The perpetrators were believed to belong to mafia-like groups known as “triads,” although experts cautioned there was no evidence Chinese officials ordered the gangs to attack.

“Hong Kong is now facing the most severe situation since its handover,” Zhang Xiaoming, one of the most senior Chinese officials overseeing Hong Kong affairs, said last week.

On Monday, Yang Guang, the head of the Chinese Cabinet’s Hong Kong and Macao Affairs office, described the protests in Hong Kong as “terrorism” for the first time.

“We should relentlessly crack down on such violent criminal acts without mercy, and we firmly support Hong Kong police and judicial authorities in bringing the criminals to justice as soon as possible,” he said.

Communist Party-backed media outlets in China have repeatedly suggested the United States is playing a covert role in the protests, and on Friday, a pro-Beijing newspaper published personal information about a US diplomat, Julie Eadeh, who was photographed meeting opposition activists in a hotel.

The State Department said the publication of Eadeh’s private information was the behaviour of a “thuggish regime.”

Q: What does the United States have to say about all this?

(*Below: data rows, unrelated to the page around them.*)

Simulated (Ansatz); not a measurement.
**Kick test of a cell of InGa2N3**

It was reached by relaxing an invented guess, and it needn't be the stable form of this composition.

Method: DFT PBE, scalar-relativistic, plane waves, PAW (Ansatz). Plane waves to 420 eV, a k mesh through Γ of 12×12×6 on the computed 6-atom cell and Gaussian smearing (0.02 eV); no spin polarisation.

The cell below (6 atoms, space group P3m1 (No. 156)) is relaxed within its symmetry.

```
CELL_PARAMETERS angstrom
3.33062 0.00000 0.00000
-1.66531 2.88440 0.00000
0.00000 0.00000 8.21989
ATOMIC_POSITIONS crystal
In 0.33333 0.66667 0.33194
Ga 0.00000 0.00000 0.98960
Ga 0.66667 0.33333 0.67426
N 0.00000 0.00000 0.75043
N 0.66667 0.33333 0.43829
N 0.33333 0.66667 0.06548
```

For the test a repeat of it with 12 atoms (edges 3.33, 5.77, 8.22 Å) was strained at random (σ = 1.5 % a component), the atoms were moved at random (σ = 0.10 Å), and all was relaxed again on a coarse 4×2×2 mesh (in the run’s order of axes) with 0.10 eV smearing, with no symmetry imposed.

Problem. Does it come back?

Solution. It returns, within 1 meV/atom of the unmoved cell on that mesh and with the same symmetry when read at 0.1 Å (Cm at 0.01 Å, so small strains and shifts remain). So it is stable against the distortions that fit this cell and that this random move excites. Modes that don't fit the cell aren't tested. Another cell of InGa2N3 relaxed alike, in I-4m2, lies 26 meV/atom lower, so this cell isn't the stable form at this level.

A: After the Chinese Foreign Ministry said Washington “owes the world an explanation” about its role in Hong Kong, Secretary of State Mike Pompeo called claims that the United States is behind the protests “ludicrous.”

“I think the protests are solely the responsibility of the people of Hong Kong, and I think they are the ones that are demanding that their government listen to them and hear their voices,” Pompeo said.

Last week, the United States issued a travel warning for Hong Kong, advising visitors to avoid areas where protests could break out with little notice.